• Three links about mission

    Back to business. I’ve been having a quiet few days on the blog what with Holy Week and the joy of the resurrection to cope with.

    Over that time, I’ve noticed a few articles appearing online which are well worth taking note of.

    Firstly, the report which was headlined in the Sunday Times which was a survey of where the churches are. It is something of a tradition of the Sunday Times to carry surveys saying that the church is in trouble over the Easter weekend.

    There’s a report about this one over on the Reuters site and it is worth looking at, together with some more analysis linked to over at Thinking Anglicans. Perhaps the least newsworthy item is that 76 % of Scots think the Church of England is out of touch. Well, you don’t say.

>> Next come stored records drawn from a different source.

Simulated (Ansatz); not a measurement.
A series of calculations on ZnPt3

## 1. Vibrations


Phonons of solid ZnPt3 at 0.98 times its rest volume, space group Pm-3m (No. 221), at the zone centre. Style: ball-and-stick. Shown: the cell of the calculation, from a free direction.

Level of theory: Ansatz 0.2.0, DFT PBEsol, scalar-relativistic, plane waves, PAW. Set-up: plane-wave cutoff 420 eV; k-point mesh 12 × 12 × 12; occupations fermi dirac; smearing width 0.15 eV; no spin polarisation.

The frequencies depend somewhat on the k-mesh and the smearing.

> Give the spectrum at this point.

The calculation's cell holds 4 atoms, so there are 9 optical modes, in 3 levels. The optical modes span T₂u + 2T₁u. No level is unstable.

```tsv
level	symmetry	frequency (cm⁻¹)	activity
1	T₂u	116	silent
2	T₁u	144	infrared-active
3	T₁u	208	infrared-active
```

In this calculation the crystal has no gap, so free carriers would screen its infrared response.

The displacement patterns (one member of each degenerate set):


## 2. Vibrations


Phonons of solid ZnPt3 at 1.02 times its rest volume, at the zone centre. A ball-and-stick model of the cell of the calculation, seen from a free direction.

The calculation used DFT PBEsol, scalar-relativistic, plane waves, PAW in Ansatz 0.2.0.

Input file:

    However, there’s things that are worth thinking about. The Sunday Times interpreted it all as meaning that there is a lack of moral leadership coming from the churches and that people are trusting clergy less. (Whether clergy are trusting the laity more or less is perhaps a much more interesting question).

    Then over in the Spectator there is a rather depressing account of what it was like for Ysenda Maxtone Graham to go to a rural church for an Easter Day. It is worth a read even though you won’t like it. No, it is worth a read because you won’t like it. Before you click on the link, recite a bit of Burns a few times over. “O would some power the giftie gie us to see ourselves as others see us.”

    Then, rather more positively but just a troubling is Andrew Brown’s very thoughtful piece on the Guardian website: How do churches get new bums on seats? Get rid of the boring old ones.

    Really interesting analysis of why church-planting has worked for some people – because it produces the commitment in younger people that is needed to make the church swing which they are unlikely to throw at churches that are struggling which are full of older people wanting things not to change.

    Now, the string that ties these three pieces of work together is a hunch that the two things which affect whether or not someone new will come back to a church and give it a go are firstly what happens there on a Sunday and secondly how they feel about those who are there on a Sunday. (And it is worth pondering for a moment which might be easier to change).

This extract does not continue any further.